Brock Clarke is the author of seven books of fiction, most recently a collection of short stories, The Price of the Haircut. His novels include The Happiest People in the World, Exley (which was a Kirkus Book of the Year, a finalist for the Maine Book Award, and a longlist finalist for the IMPAC Dublin Literary Award), and An Arsonist's Guide to Writers' Homes in New England (which was a national bestseller, and American Library Associate Notable Book of the Year, a #1 Book Sense Pick, a Borders Original Voices in Fiction selection, and a New York Times Book Review Editor's Choice pick). His books have been reprinted in a dozen international editions, and have been awarded the Mary McCarthy Prize for Fiction, the Prairie Schooner Book Series Prize, a National Endowment for Arts Fellowship, and an Ohio Council for the Arts Fellowship, among others.

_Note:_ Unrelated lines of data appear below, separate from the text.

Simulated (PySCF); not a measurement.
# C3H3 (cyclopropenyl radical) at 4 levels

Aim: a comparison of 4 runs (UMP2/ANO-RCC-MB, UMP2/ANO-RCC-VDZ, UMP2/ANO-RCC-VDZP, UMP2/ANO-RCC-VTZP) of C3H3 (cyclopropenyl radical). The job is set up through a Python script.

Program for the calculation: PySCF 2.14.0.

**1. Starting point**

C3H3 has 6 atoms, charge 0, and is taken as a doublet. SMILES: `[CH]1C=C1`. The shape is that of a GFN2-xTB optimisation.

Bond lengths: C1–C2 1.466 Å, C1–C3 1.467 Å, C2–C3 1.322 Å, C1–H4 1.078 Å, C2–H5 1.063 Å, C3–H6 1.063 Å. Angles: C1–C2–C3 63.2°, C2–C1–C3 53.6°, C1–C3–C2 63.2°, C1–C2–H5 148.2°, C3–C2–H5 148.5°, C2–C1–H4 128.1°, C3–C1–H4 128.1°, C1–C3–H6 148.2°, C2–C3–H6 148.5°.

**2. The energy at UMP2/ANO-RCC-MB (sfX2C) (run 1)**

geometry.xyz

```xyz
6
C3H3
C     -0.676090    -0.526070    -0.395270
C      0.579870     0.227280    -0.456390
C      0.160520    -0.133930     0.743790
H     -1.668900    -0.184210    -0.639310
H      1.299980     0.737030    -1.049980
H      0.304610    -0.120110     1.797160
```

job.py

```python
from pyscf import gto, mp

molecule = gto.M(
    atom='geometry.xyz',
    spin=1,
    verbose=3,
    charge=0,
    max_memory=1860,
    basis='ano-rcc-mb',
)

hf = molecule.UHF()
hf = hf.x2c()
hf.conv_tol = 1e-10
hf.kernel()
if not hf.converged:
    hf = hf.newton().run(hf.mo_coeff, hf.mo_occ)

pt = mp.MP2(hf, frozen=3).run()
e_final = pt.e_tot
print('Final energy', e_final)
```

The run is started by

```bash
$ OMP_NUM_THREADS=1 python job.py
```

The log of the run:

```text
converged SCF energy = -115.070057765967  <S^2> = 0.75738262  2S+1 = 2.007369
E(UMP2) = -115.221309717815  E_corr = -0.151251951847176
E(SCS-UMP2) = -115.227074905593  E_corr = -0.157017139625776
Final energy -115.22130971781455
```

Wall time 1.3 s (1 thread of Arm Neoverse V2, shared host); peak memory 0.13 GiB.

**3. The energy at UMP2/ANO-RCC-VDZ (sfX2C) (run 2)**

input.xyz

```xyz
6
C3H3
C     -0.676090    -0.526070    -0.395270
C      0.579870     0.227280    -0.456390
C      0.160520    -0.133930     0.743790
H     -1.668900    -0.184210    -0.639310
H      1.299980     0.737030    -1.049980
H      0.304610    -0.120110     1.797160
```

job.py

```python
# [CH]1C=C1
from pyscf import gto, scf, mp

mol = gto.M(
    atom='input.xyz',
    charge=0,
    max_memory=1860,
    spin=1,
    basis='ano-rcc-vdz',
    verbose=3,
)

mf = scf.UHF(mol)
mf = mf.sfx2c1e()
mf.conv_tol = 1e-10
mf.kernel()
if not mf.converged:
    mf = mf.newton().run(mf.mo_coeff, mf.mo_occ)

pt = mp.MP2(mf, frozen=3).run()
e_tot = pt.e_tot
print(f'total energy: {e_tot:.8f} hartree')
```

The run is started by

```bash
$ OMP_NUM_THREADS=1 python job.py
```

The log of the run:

Clarke's individual stories and essays have appeared in The New York Times Magazine, Boston Globe, Virginia Quarterly Review, One Story, The Believer, Georgia Review, New England Review, Southern Review, and have appeared in the annual Pushcart Prize and New Stories from the South anthologies, and on NPR's Selected Shorts.
Clarke lives in Portland, Maine and teaches creative writing at Bowdoin College and in The University of Tampa's low residency MFA program.